I'm reading Jeffrey's A first look at rigorous probability theory, in particular, Proposition 8.4.10. Here is a sketch of the proposition and its proof:
There are two places in the Proof I'm stuck on.
The first one is in the first paragraph. I'm confused about why a finite state space implies that $h_{ji}^{(m)} \geq \delta$ for all states $j$, and for some $m \in$ N and $\delta > 0$?
The second confusion follows immediately at the beginning of the second paragraph, that is, how does the author come up with the result $1 - h_{ii}^{(n)} \leq (1- \delta)^{\lfloor n/m \rfloor}$?
Any advice is greatly appreciated!!
The first point follows from $$ \lim_{m \to \infty} h_{ji}^{(m)} = f_{ji} > 0. $$ The idea is that for these things to be converging to something positive, eventually they all have to stay positive.
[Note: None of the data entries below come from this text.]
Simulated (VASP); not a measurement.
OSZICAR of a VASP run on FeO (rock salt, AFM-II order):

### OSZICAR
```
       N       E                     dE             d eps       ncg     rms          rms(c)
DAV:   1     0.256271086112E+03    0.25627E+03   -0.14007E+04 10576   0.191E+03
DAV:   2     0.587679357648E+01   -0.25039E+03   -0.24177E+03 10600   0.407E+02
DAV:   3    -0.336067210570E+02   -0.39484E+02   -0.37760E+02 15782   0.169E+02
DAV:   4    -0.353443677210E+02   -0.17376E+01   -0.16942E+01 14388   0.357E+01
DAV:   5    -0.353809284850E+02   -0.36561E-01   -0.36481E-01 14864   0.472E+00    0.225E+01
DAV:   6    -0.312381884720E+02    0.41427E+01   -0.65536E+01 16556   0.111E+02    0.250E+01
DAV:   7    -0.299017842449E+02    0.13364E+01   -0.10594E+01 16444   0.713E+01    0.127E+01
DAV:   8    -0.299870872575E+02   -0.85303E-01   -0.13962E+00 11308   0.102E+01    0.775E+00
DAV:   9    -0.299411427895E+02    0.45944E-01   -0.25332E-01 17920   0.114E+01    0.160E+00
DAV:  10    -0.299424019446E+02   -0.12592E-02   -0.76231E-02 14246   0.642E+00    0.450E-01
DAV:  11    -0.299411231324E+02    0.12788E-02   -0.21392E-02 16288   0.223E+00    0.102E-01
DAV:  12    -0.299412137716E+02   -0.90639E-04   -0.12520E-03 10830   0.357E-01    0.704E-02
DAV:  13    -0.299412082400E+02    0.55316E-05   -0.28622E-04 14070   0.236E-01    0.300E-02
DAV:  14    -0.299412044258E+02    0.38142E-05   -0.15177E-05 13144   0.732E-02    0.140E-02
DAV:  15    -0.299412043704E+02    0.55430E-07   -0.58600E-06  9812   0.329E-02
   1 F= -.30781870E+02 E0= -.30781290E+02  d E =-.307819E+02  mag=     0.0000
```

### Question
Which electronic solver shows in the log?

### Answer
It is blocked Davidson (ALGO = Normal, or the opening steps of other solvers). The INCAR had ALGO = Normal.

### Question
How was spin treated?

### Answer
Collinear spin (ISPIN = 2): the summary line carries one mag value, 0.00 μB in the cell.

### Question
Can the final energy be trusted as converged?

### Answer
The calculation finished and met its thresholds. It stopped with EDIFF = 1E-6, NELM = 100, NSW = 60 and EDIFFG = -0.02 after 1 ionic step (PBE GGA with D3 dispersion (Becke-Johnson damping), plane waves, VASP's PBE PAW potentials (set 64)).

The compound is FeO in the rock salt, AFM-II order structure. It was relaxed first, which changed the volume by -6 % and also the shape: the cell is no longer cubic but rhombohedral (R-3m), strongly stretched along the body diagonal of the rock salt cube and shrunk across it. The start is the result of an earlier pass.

Let's make things concrete. For that limit above to hold, there has to be a value $k_j$ such that $h_{ji}^{(k_j)} \ge \frac12 f_{ji}$. (Otherwise, if $h_{ji}^{(m)}$ never reaches even $\frac12 f_{ji}$, how can it converge to $f_{ji}$?) Note that $h_{ji}^{(m)}$ is non-decreasing, so we have $h_{ji}^{(m)} \ge \frac12 f_{ji}$ for all $m \ge k_j$.
Now choose $\delta$ to be minimum of $\frac12 f_{ji}$ over all states $j$, and let $m$ be the maximum of $k_j$ over all states $j$. Then for each $j$, $h_{ji}^{(m)} \ge h_{ji}^{(k_j)} \ge \frac12 f_{ji} \ge \delta$.
For the second point: having $h_{ji}^{(m)} \ge \delta$ tells us that no matter where the random walk is at any time, with probability at least $\delta$ it will visit state $i$ in the next $m$ steps. We're looking at $1 - h_{ii}^{(n)}$: the probability that the random walk stays away from state $i$ for $n$ steps.
In the first $m$ steps, there's at least a $\delta$ probability of visiting $i$. If that doesn't work out, then in the next $m$ steps, there's at least a $\delta$ probability of visiting $i$. If that doesn't work out either, then in the next $m$ steps, there's again at least a $\delta$ chance of probability $i$, and so on.
So the probability of avoiding $i$ is at most $1-\delta$ after $m$ steps, at most $(1-\delta)^2$ after $2m$ steps, at most $(1-\delta)^3$ after $3m$ steps, and so on. It is at most $(1 - \delta)^{\lfloor n/m\rfloor}$ after $\lfloor n/m\rfloor m$ steps, by the same reasoning. Since $n \ge \lfloor n/m\rfloor m$, the probability is at most $(1 - \delta)^{\lfloor n/m\rfloor}$ after $n$ steps, too.